The Financial Times quotes JINSA President & CEO Michael Makovsky on Biden/Israel

Gage Skidmore from Surprise, AZ, United States of America, CC BY-SA 2.0 <https://creativecommons.org/licenses/by-sa/2.0>, via Wikimedia Commons

US President Joe Biden has been loath to get sucked into a protracted Israeli-Palestinian conflict, preferring instead to rely on regional partners to end the worst violence since 2014.

With communal tensions high, Israel pounding the Gaza Strip and Palestinian militants firing rockets, Washington has dispatched Hady Amr, the US state department’s top official on Israel and Palestinian affairs, to meet Israeli and Palestinian leaders. The administration has reached out to Egypt, Qatar, Jordan, Tunisia, Saudi Arabia and the United Arab Emirates in dozens of urgent calls to try to shape a regional response.

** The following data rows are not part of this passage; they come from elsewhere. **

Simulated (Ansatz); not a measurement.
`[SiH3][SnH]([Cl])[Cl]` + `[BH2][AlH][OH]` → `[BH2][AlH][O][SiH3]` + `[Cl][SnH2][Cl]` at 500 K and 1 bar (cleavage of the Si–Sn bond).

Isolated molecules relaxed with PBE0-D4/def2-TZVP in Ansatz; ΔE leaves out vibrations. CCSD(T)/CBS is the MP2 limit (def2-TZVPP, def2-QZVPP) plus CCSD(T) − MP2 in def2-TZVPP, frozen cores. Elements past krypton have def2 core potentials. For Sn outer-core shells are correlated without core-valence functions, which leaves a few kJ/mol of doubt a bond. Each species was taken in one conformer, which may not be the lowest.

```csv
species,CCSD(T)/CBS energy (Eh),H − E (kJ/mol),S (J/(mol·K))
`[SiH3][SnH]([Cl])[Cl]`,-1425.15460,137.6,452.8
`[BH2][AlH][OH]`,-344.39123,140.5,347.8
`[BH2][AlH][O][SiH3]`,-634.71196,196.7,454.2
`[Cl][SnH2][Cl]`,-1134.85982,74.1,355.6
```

Secretary of state Antony Blinken, national security adviser Jake Sullivan and defence secretary Lloyd Austin got involved in the regional broker attempts before Biden promised on Wednesday to “stay in touch personally” with Benjamin Netanyahu, Israel’s prime minister, according to the US readout of their call.

But several factors are likely to thwart any US effort to end the crisis, including the fact that Washington has little leverage over Hamas, designated a terrorist organisation by the US.

While Biden on Wednesday reaffirmed Israel’s right to defend itself, his “preferred position is that this thing disappears”, said Aaron David Miller, a former Arab-Israeli negotiator in multiple US administrations. “His risk aversion on this issue will be maintained unless there is some [mass casualty] event . . . and this really deteriorates.”

As of Thursday, the death toll stood at 87 in Gaza and seven in Israel.

America’s historically strong bipartisan support for Israel was tested during the Obama era and Netanyahu enjoyed a strong rapport with Donald Trump, who delivered strong gains for the Israeli right. Biden has a more nuanced relationship with the Israeli premier than his predecessors.

While Biden has restored US aid for Palestinian refugees, cut by his predecessor, he has not undone other Trump-era initiatives, such as the relocation of the US embassy to Jerusalem or the closure of the Palestine Liberation Organization’s office in Washington.

Biden opposes Israel’s settlement policy on the West Bank, which most of the world considers illegal, but he has opposed demands from some on the left of the Democratic party that the US should condition support to Israel according to its treatment of Palestinians, calling the idea “preposterous”.

“[He’s] sympathetic to Israel fundamentally and I think on this he’s distinguished himself from the progressives,” said Michael Makovsky, president of the Jewish Institute for National Security of America, a conservative group of pro-Israel hawks, adding Biden himself had always been known as “a pro-Israel guy”.

“I give him credit . . . I think here [on Israel-Palestinian issues] he’s been better than the Obama administration,” he added. “They’re not looking to pick public fights with Israel.”

A UN diplomat said the US had twice this week blocked efforts from UN security council members during UNSC meetings to issue a statement or even lesser measures addressing the violence. “People were surprised,” added the diplomat. The US also wanted to delay Friday’s planned open meeting of the UN security council on the issue to Tuesday, the diplomat said.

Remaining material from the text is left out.